There are two issues here that I'd like to address separately:

  1. Etherpad shouldn't crash if a DB query throws. This should be easy to fix.
  2. The query shouldn't time out. This is the same problem as: https://github.com/ether/ep_adminpads2/issues/25#issuecomment-986198640. Unfortunately, fixing this is delicate work because it involves changing how pads are saved to the database. It will likely break some plugins.
rhansen commented 2 years ago
  1. Etherpad shouldn't crash if a DB query throws. This should be easy to fix.

Sigh, I jinxed myself by saying that. It's not easy to fix. IIUC, what's happening is the MySQL server is so busy trying to enumerate all pads that unrelated queries over other pool connections are timing out.

0x46616c6b commented 2 years ago

Thanks a lot for your constant work of improvement and support to help for our issues we have.

Will #5347 apply in the next release? We would like to test it and give a feedback.

rhansen commented 2 years ago

Yes, it will be in the next release (1.9.0). Unfortunately, I think there's a low probability that PR will fix the issue for you. (It might, so it's still worth trying.)

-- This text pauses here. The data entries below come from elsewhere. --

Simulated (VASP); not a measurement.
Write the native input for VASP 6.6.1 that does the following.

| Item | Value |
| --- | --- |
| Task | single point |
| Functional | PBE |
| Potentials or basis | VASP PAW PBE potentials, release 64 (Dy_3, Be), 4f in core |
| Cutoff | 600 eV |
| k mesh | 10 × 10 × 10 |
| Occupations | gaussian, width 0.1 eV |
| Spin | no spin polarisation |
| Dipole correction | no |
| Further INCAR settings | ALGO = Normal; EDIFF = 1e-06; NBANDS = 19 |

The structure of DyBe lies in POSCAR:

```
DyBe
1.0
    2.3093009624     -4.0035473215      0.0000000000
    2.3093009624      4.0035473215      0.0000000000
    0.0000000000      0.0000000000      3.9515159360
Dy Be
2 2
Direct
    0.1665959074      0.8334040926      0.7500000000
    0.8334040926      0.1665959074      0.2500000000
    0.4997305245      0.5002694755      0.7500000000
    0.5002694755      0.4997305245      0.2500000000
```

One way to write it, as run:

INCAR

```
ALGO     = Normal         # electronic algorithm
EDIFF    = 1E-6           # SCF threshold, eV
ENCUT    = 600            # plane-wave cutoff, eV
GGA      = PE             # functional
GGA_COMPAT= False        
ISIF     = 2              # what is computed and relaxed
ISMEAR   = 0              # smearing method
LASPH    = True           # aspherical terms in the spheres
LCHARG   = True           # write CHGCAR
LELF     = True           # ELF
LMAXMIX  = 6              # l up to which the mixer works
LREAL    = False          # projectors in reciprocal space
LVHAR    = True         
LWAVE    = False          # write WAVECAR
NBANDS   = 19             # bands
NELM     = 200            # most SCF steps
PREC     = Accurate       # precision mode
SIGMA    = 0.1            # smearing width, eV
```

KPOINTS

0x46616c6b commented 2 years ago

Okay, we keep trying and still hope 🤞

leesha19 commented 2 years ago

Okay, we keep trying and still hope 🤞

hey i would like to know one thing....if we contribute here is etherpad going to pay us ...and if it then whats the criteria how many pull req

stale[bot] commented 2 years ago

This issue has been automatically marked as stale because it has not had recent activity. It will be closed if no further activity occurs. Thank you for your contributions.

0x46616c6b commented 2 years ago

We tried another time to get deeper in this problem. As we are using MariaDB/MySQL for Storage with MyISAM engine we looked what ueberDB would trigger in the database and did this:

MariaDB [etherpad]> SELECT COUNT(`key`) FROM store WHERE `key` LIKE 'pad:%' AND `key` NOT LIKE 'pad:%:%';
+--------------+
| COUNT(`key`) |
+--------------+
|        18924 |
+--------------+
1 row in set (51.514 sec)

After some improvements for our MariaDB instance we reduced the query time from ~90 seconds to ~53 seconds. But we were still not satisfied. So we noticed that we have ~18k Pads but 100.000.000 rows in MariaDB. So we stumble upon an old problem, that the sessionstorage still rapidly growths:

MariaDB [etherpad]> SELECT COUNT(*) FROM store WHERE `key` LIKE 'sessionstorage%';
+----------+
| COUNT(*) |
+----------+
| 38923592 |
+----------+
1 row in set (5 min 44.863 sec)

We cleaned around one year ago all entries starting with sessionstorage from the database and after that year 40% of the database is used by this entries.

We will again clean the database from this entries and waiting for 1.9.0 release which hopefully fix the session creation. After we cleaned up the database I will bring new timings of our queries to compare.

stale[bot] commented 1 year ago

This issue has been automatically marked as stale because it has not had recent activity. It will be closed if no further activity occurs. Thank you for your contributions.

xshadow commented 1 year ago

Not stale.